I shall never be able to relate or pen down all that I gathered on the pilgrimage. The ghosts of the old travellers still haunt the road, many villagers told me that they still hear the tinkling of the bells of the bullock carts, the chanting songs of the palanquin bearers and the cries of ‘Jai Jagannath’ which the pilgrims broke into on seeing others.

Looking back, I recollect the small incident that had put me on the quest for searching the Jagannath Sadak. It was sometime in December 2007, I was traveling to Kolkata after an overnight stopover at Balasore. We had started early in the morning, before dawn, as I wanted to reach Kolkata and finish my work and come back the same day. There was an early morning mist which hung low, rising from the wet fields on both the sides of the road and getting thick and dense as we approached river bridges.

Somewhere near Jaleswar, I realised that visibility was pretty low, the headlights that had been switched on reflected back from the milky miasma. I asked the driver to stop at a lay by near the road and wait for sun up as the mist would have cleared with the sun. As I stood on the highway, I could make out a small group of persons who had climbed onto the road. They were farm labourers, as a few of them were carrying their tools of the trade on their shoulders. I saw them clamber up the road and then immediately a few of them prostrated on the road, the rest just bent over and touched the road with their finger tips and then touched their foreheads. This all happened in that flash of a few seconds, they all scrambled over to the other side and descended the embankment and disappeared into the mists.

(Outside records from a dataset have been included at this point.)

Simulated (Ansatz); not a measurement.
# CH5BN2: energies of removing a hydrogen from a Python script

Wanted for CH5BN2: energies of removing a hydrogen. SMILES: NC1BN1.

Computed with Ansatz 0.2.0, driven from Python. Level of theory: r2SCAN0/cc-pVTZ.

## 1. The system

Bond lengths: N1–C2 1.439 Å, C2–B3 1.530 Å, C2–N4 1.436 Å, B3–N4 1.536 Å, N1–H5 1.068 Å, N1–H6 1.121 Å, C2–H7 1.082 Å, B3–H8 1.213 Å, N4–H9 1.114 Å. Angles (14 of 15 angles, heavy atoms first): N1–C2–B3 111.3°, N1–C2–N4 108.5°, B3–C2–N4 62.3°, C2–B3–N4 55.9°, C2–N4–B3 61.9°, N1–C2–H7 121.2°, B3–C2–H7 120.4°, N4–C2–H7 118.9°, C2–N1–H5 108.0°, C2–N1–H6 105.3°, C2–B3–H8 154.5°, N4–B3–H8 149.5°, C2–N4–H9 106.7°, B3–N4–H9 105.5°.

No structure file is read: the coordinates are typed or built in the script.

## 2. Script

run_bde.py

It took me a few seconds to comprehend what had happened. The scepter of a dozen ghostly figures appear, prostrate on the road and then away they go. Somehow I could not fully comprehend and my curiosity was aroused. I looked around for some shrine of sorts that usually occur on the roadside in this part of the country. It is common to see a small rock smeared with vermillion red or orange representing the Goddess Durga or Hanuman under a big tree every half a kilometer on the highway. In some places a trident is struck on the ground and a small shivaling kept. Most of these spots have a small collection box affixed in the ground or chained down with a lock. Many of the truck drivers stopped to and drop a coin and take a smudge of the vermillion or orange “sindoor” which they applied to their foreheads for ensuring a safe journey.

However I could not see any such shrine in the vicinity. My curiosity got the better of me, and soon I was scurrying behind them. They had already covered a good distance and I had to jog a bit before I caught up with them. I called out to them, the group slowed and a few stopped. The rest kept up their hurried pace. I was huffing and puffing by the time I got to the stragglers. The trio had curious, exasperated, and enquiring expressions on their faces. In these rural parts people do not liked to be called from behind, usually when they are off to work.

“Why did do prostrate on the road? I enquired. They gave an incredulous looks.

“Don’t you not know that this is the Jagannath Sadak, the road which ends at the Singhadwar at Puri”.

“Yes, I know that this is the road to Puri, but why worship it.”

“It has been always done, babu. We are poor folks; we cannot go to Puri so we take the Lords blessings from his road. How are you not aware, you have come from Puri”?

They were a marked impatience in their voices, and I did not want to irritate them anymore. I stood there still trying to comprehend fully the explanation that they had offered. They soon disappeared into the mist, talking about my stupidity in being unaware of the Lord’s Road. Later on when I looked back, I realised that there was no reason why I had stopped, I normally attacked inclement weather, and be it rains or fog, and I would plod along. Somehow it was some divine providence that had made me stop and put me on the road of the discovery of the Jagannath Sadak.